Saturday, March 28, 2015

'Talents of country youths were not always recognized'

George 'Buster' Singleton
(For decades, local historian and paranormal investigator George “Buster” Singleton published a weekly newspaper column called “Somewhere in Time.” The column below, which was titled “Talents of country youths were not always recognized,” was originally published in the Nov. 18, 1993 edition of The Monroe Journal in Monroeville, Ala.)

In looking back over the years, I see many opportunities that passed by the country boys and girls because of poor communication, lack of interest by certain individuals and non-exposure to competition.

I grew up with many young country friends who could have excelled in various sports, such as golf, football, swimming, wild bull-riding and many more. The reasons were that these youths were never given the chance to compete in the presence of those who could have placed them in the eyes of the public.

For example, my friend Maurice could have starred in many a jungle movie had the right someone seen him swing from a grapevine with only one hand. Besides, he could eat possum grapes with the other hand while in mid-flight.

Ideal for Tarzan movie

He would have been ideal for that special Tarzan movie. He even could wrap the vine around his leg and swing with both arms free. Just think how easily he could have saved the fair lady from the jaws of angry crocodiles in a jungle movie.

But he never made the movies because no directors ever traveled through the back country of Marengo County. After thinking about this, I’m sure the movie industry is poorer because that right person never saw Maurice swing on that wild grapevine.

I know for sure that I would have been a great golf pro had I had the opportunity to practice on some nice golf course and be seen by the right people. But I never got the opportunity to show off my skills.

I could take a broken hoe handle and knock a small sweet potato for almost the distance of 200 yards. Unlike playing golf, the distance of my drive depended largely on the size of the sweet potato. I probably would have made Jack Nicholas look like a beginner had I been seen driving that sweet potato by the right golf professionals.

As I look back through those yesterdays, there was a young lady I went to school with who could have been an all-time great in the wrestling ring. Loree took great pride in slipping up behind us boys when we weren’t looking and grabbing us around the shoulders and squeezing the living daylights out of us. Sometimes, she would grasp you by the neck and squeeze until you turned purple. When she finally turned you loose, you were so busy trying to get your breath back until you didn’t realize she had calmly walked away laughing.

She was the champion on the girls soccer team. One day she kicked a soccer ball so hard it hit a member of the opposing team and broke her collar bone. She wanted to play football, but during those days, this wasn’t ladylike. To tell the truth, all the young men that went out for football were afraid that Loree might hurt someone seriously if she had been allowed to train for the team.

The football team elected her to be a cheerleader instead. This she did in an outstanding manner; she could yell and holler louder than anyone I’ve ever seen. Besides, no one on the opposing team dared say anything bad about the Sweet Water Bulldogs. Life was too precious to take that kind of chance.

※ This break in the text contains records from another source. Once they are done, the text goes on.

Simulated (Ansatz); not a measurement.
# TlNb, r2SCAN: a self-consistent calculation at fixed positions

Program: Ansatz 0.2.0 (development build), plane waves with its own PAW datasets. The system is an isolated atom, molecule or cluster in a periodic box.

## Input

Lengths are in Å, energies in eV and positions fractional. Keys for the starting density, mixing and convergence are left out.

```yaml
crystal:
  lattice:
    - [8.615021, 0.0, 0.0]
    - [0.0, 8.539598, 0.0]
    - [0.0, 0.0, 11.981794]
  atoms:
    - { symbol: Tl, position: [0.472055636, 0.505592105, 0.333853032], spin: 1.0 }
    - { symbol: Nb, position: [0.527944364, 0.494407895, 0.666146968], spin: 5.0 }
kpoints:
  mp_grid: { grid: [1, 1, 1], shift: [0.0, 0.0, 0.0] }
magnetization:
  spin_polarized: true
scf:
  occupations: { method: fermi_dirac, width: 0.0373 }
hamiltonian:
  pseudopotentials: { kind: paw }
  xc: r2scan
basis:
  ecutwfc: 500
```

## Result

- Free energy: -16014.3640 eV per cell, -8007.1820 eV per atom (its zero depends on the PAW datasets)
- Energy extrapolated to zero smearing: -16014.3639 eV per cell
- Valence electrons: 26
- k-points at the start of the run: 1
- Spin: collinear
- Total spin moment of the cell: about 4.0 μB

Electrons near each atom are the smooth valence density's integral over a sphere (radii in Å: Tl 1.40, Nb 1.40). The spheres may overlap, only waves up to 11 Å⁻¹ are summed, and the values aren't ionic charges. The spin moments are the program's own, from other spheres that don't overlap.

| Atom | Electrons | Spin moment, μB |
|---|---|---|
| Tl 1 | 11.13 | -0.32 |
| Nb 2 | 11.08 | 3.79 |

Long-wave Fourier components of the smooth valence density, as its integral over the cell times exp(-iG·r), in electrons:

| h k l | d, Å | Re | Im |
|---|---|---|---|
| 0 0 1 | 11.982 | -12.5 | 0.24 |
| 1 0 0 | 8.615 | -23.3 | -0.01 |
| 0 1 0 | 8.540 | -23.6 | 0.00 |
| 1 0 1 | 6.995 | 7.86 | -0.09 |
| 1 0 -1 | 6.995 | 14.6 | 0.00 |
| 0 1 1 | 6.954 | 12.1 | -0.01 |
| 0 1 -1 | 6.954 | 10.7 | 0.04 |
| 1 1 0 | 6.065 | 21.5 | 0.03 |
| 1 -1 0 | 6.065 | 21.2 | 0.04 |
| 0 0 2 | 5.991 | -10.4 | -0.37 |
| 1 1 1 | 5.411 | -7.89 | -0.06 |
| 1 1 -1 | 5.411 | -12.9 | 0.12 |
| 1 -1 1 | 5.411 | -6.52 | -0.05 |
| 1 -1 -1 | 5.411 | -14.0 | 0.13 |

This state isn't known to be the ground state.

Then, there was my friend Enoch; he would have made an outstanding running back had the regulations permitted us to use a watermelon instead of a football. He could run the 100-yard dash in no time flat while carrying a 40-pound watermelon. But we were never able to get him to see the importance of running up field with a worthless ball made of leather.

He saw no reason in running all that distance when, once he got to the other end of the field, he couldn’t hide in the bushes and eat the darn thing. Perhaps if the right person had witnessed Enoch running the 100-yard dash with a 40-pound watermelon, the playing rules might have been changed a bit. If this had happened, I’m sure he would have made All-American.

Not too smart

My friend Jack wasn’t all that smart. We knew that from way back. One day during the cold winter months when we were in the seventh grade, our teacher instructed Jack to go and get some water and put it in the heater. The large pot-bellied wood-burning heater had turned a cherry red from the hot fire inside. The teacher assumed that Jack knew that the water was to be put in a container on the top of the large heater to keep the air within the room from becoming too dry.

No one paid any attention as Jack came in with the pail of water and opened the heater door and dashed the water into the red hot heater. A loud explosion sounded, as soot and ashes swept across the classroom in a billowing cloud. Our teacher fainted; all 34 students tried to get out of the classroom at one time.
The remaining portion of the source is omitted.